• Matt

Errors Are Not Failures

I make mistakes. You probably make mistakes. We all make mistakes. If we keep on going and learn from our mistakes we are not failures, we are better. We might not make the same mistake again and we understand what we're doing a bit more each time. Experience comes from doing things - expertise comes from doing things wrong and learning from it.


I used to develop future safety critical systems for military aircraft and was particularly interested in the mechanics of failure and how to avoid failure. The technical literature talks about systems having or developing faults, which cause errors that eventually lead to failure where the system stops doing its job. You may have heard of the 'swiss cheese model' of safety systems. Think of a stack of slices of swiss cheese with randomly positioned, variously sized holes in each. A hole in a slice is a fault, holes lining up are errors a clear path all the way through is a failure. An engineer's job is to avoid as many holes as possible and put in place mechanisms to either stop holes lining up or to do something about them when they inevitably do.


There are lots of different sources of faults: development processes, organisational/cultural, poor materials, bad code and operational misuse. Equally there are many ways of catching faults before they make it into an operational system. Quality control in factories, development testing and project reviews are some early steps. Redundancy, monitoring and reconfigurable systems are operational system techniques.
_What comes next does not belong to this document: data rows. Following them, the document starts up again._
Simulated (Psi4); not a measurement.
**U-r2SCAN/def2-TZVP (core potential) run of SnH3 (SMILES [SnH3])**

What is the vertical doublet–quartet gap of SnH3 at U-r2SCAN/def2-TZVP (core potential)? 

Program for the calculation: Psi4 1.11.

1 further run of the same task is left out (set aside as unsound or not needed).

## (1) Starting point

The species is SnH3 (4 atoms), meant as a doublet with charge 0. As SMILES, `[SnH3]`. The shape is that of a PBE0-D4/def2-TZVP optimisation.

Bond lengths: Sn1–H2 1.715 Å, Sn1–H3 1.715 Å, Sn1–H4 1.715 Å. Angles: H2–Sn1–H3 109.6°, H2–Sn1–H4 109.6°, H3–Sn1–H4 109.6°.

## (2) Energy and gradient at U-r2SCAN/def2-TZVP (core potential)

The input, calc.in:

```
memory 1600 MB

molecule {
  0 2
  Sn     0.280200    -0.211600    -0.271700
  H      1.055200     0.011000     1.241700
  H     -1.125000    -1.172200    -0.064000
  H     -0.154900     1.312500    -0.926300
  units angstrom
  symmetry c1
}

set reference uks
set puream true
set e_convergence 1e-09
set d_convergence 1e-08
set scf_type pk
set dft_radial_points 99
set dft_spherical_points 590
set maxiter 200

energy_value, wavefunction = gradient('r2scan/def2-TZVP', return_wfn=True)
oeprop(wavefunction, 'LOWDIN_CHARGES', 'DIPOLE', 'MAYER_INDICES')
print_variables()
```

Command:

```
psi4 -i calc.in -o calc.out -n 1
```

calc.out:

I work solo most of the time and my work is usually reviewed on delivery to the customer. Perhaps mission rather than safety critical and I do have good clients who appreciate that my work is research & development, at low/medium Technology Readiness Level [see NASA] and a step in the process of learning. Faults and errors are good things to uncover in this type of work.


Fitting out The Geekery has been different. I'm the only customer at the moment and I'm pretty hard on myself. I'm also doing most of the work without anyone else overseeing it. I've made a few mistakes and a recent one was a whopper - really obvious and easy to have avoided.


I'd been given a large vinyl logo by the guys who did my signage. It was too small and was going to be thrown away, instead I decided to install it on a cabinet I freecycled. I stood the cabinet on its end on a table so I could be sure to align the logo and get it straight. I peeled and stuck, avoided too many bubbles and smoothed out most that did happen. I even scalpeled the logo to go over the vents, keyholes and gaps. At the end I was very pleased with myself. It looked awesome.


I lifted the cabinet back onto its feet and stepped back to take in my glory and immediately spotted a huge problem. Although the logo was straight, bubble-free and carefully cut into the structure - at was upside down. I'd forgotten to step back and review my setup before diving in to the execution. A school boy error that working in a team would probably avoided. Having more eyes on from different perspectives is crucial in any engineering project.


I decided to leave the logo as it was in all its upside-down glory. This is The Geekery's biggest reminder of what can go wrong. A permanent reminder to step back and review. To get more eyes on. To find different perspectives early on.


I have pledged to keep the physical reminders of my failures and display them proudly next to my successes. I want to show the process of errors leading to learning rather than failure. I've turned this error into a feature that teaches how to be a better Engineer. This will be part of the culture of The Geekery as a place of excellence and learning.